During the presidential election of 2004 we heard much about “chads”. After the reporters had exhausted their supply of words about such things as “dimpled chads” and “hanging chads”, they moved on to enlighten us about the country Chad and then to teach Americans – many for the first time – about St. Chad, who was bishop of Mercia in 7th century Britain.
The story of St. Chad’s life (which is similar to that of other holy men Christians revere as saints) seemed to resonate with many people as having something profound to say about disputed elections.
Born around the year 620, Chad was one of four brothers, all of whom became priests and two (Chad and Cedd) who were consecrated as bishops. Chad became a monk, with St. Aidan of Lindisfarne as his spiritual father. He eventually succeeded his brother, Cedd, as abbot of Lastingham Abbey in Yorkshire.

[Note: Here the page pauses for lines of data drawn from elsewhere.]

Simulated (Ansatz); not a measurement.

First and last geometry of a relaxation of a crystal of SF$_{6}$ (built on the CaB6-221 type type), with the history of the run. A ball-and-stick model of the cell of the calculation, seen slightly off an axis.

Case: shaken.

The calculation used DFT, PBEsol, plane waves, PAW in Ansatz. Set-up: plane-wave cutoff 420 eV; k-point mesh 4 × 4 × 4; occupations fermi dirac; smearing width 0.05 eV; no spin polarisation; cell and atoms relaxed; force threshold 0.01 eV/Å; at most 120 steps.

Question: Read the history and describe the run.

The Council of Whitby, in 664, proclaimed the Roman manner of calculating the date of Pascha (as opposed to the system used by the Irish) to be the Orthodox Catholic use. Soon after this conciliar decision, King Oswy called for the priest Wilfrid, who had spoken eloquently at Whitby, to be consecrated Bishop of York.
Wilfrid traveled to Gaul and with great pomp and ceremonial was made a bishop. However, his prolonged stay in Gaul left the people of Northumbria without a bishop and so, during his absence, Chad was chosen to lead the Church. En route to Canterbury to be consecrated by Archbishop Desduit, Chad learned of the Archbishop’s death, so he received his consecration from a “questionable” source – British bishops still following the Celtic customs now considered “non-canonical”.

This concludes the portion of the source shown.